RE: Tag Soup (was: FW: XHTML)

On Fri, 3 Dec 1999, Dave Raggett wrote:
> On Fri, 3 Dec 1999, Jelks Cabaniss wrote:
> > Arjun Ray wrote:
> > 
> > > The tragedy is that a formal spec for Tag Soup was never written.
> > 
> > Especially since it's going to be around for a long, long time.

Indeed.  The trouble seems to be that the truth underlying this prognosis
is an ugly one, and the ugliness prompts a reluctance to acknowledge it.

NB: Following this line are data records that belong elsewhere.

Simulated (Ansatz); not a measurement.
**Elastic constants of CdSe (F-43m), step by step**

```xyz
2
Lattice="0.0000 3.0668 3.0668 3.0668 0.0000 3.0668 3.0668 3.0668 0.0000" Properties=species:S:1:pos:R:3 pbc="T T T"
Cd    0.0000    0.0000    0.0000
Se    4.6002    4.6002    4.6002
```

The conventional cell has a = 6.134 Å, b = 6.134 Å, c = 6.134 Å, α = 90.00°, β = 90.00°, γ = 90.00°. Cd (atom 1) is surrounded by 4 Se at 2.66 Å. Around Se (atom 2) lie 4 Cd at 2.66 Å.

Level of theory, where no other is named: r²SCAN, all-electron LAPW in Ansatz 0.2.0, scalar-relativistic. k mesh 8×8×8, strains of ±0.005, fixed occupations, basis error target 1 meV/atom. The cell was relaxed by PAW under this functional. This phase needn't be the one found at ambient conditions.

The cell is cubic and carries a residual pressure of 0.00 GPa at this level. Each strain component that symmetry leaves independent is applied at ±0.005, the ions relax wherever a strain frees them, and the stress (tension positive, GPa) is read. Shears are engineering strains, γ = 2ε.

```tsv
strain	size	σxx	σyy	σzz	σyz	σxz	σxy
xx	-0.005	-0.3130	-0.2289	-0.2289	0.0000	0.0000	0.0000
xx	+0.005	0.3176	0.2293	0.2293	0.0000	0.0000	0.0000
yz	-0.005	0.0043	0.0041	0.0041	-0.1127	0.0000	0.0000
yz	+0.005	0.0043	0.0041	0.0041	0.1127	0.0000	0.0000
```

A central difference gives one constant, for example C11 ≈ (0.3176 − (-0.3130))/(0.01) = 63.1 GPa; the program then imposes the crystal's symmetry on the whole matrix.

> > Even if UAs next year onward reject any and all malformed documents
> > declaring themselves with XHTML DOCTYPEs and namespaces, if they
> > can't also grok Tag Soup, who in the General Public would want to 
> > use them?  

Yep.  Gresham's Law.

> > Content is what is important, and the GP cares less if the content
> > is encrypted in Tag Soup.
> > 
> > So UAs with real XML/SGML parsers will still need a TAGSOUP.DLL
> > for the foreseable future ...
> 
> My work on HTML Tidy was motivated by an attempt to deal with this
> by providing an Open Source solution for converting Tag Soup
> documents into something easier to process.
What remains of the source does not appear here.